The ‘fair use’ defence used by AI companies to justify training their models with unlicensed content was scrutinised in the US courts last week, with the judge overseeing a key lawsuit filed by a group of authors against Meta telling the tech company, “I just don't understand how that can be fair use”.
That comment came in the context of the ongoing legal battle between the authors and Meta over its use of content from thousands of books that it torrented to train its Llama model. At times Judge Vince Chhabria seemed wholly unconvinced that the fair use defence applies to AI training.

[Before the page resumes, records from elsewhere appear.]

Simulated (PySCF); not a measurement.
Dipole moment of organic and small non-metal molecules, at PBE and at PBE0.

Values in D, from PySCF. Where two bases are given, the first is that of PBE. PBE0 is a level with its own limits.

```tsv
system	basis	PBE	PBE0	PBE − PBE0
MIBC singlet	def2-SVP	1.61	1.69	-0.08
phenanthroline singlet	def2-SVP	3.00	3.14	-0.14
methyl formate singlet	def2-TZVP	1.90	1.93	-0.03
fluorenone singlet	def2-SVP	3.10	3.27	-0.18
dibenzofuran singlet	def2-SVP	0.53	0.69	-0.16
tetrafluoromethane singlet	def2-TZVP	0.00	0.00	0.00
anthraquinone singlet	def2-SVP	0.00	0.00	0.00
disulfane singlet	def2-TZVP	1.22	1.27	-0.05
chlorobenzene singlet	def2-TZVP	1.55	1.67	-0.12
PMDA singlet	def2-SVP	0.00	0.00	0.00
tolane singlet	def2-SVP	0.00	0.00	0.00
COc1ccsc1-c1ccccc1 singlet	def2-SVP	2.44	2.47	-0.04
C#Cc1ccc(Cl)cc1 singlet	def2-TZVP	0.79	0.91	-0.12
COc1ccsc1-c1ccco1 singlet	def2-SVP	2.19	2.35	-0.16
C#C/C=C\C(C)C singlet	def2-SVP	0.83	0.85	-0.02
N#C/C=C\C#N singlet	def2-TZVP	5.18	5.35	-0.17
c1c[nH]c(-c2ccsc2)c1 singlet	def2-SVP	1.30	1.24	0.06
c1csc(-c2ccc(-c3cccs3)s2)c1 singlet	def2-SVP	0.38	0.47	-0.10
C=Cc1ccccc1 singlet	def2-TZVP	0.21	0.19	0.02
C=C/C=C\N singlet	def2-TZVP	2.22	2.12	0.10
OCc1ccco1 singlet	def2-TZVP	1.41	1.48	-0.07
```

According to Reuters, he told Meta’s lawyers that their use of copyright-protected material to train their AI means that they can “create a product that is capable of producing an infinite number of competing products”. As a result Meta is “dramatically changing - you might even say obliterating - the market for that person’s work, and you’re saying that you don't even have to pay a licence [fee] to that person”. He then concluded, somewhat strikingly, “I just don't understand how that can be fair use”.
While that suggests that Chhabria may favour the arguments put forward by authors in this dispute, he also told the writers’ legal reps that the case would likely swing on whether or not they can demonstrate that Meta’s Llama model will damage the commercial potential of the authors’ works. That, he added, was something that has not yet been demonstrated.
Comedian Sarah Silverman and novelist Richard Kadrey are among the authors who sued Meta, accusing the tech company of copyright infringement for making copies of their books without permission when collating a training dataset for Llama. Meta claims that AI training is fair use and therefore it didn't need permission. Needless to say, the authors strongly disagree. Both sides are seeking summary judgements in their favour, requests that Chhabria was considering in court last week.
The fair use argument is at the centre of numerous lawsuits filed by American copyright owners, including record labels and music publishers, against AI companies in relation to their generative AI models. Which means as the first cases get to court, rulings on the fair use defence will impact on all the other litigation.
A judge previously rejected the fair use defence in a legal battle between Thomson Reuters and AI company Ross Intelligence, but that related to an AI-power search engine, not a generative AI model. Therefore what happens in the Llama case is more directly relevant to all the other lawsuits.
There are four main criteria for assessing whether or not the use of copyright protected works constitutes fair use. First, the purpose and character of the use, including whether it’s a ‘transformative’ use. Second, the nature of the copyrighted work. Third, the amount and substantiality of the portion taken. And fourth, the effect of the use upon the potential market for or value of the copyright-protected work.
AI companies are leaning heavily on the argument that their use of existing works is highly transformative. Meanwhile, some copyright owners have argued that the AI companies have often scraped content from unlicensed sources online, which should alone prevent them from using the fair use defence, citing precedent in case law that says there cannot be fair use of pirated material.
However, last week Chhabria was keen to focus on the fourth factor for assessing fair use claims, ie the effect Meta’s use of the authors’ works has on the potential market for or value of those very works.
That’s what prompted the judge to observe that, by using the authors’ books to train Llama, Meta is “dramatically changing - you might even say obliterating - the market for that person’s work”. So much so, “I just don't understand how that can be fair use”.
Although, that’s not to say the authors have definitely demonstrated that “the market for their actual copyrighted work is going to be dramatically affected” by Llama.
“It seems like you’re asking me to speculate that the market for Sarah Silverman’s memoir will be affected by the billions of things that Llama will ultimately be capable of producing”, the judge told the writers’ attorneys. But, he added, it’s “not obvious” to him that that is definitely the case.
One challenge here is that the existence of generative AI models like Llama might have more of a negative commercial impact on future works written by the authors - or more generally on the careers of these and other writers - rather than on the specific books that were copied as part of past training processes.
According to Wired, Chhabria alluded to this in court by providing a hypothetical music scenario. Having wondered if Taylor Swift would be harmed if her music was used to train a generative AI model, he added, “what about the next Taylor Swift?”, positing that a “relatively unknown artist” whose work was ingested by Meta would likely have their career hampered if the model produced “a billion pop songs” in their style.
These are all things Chhabria needs to consider in more detail as he further reviews the arguments presented by both sides in this case. The judge acknowledged that his conclusions will have a big impact on other legal battles and the entire AI sector, and therefore he needs to dedicate enough time to all that consideration.
At the conclusion of last week’s hearing the judge joked, “I will issue a ruling later today - just kidding - I will take a lot longer to think about it”.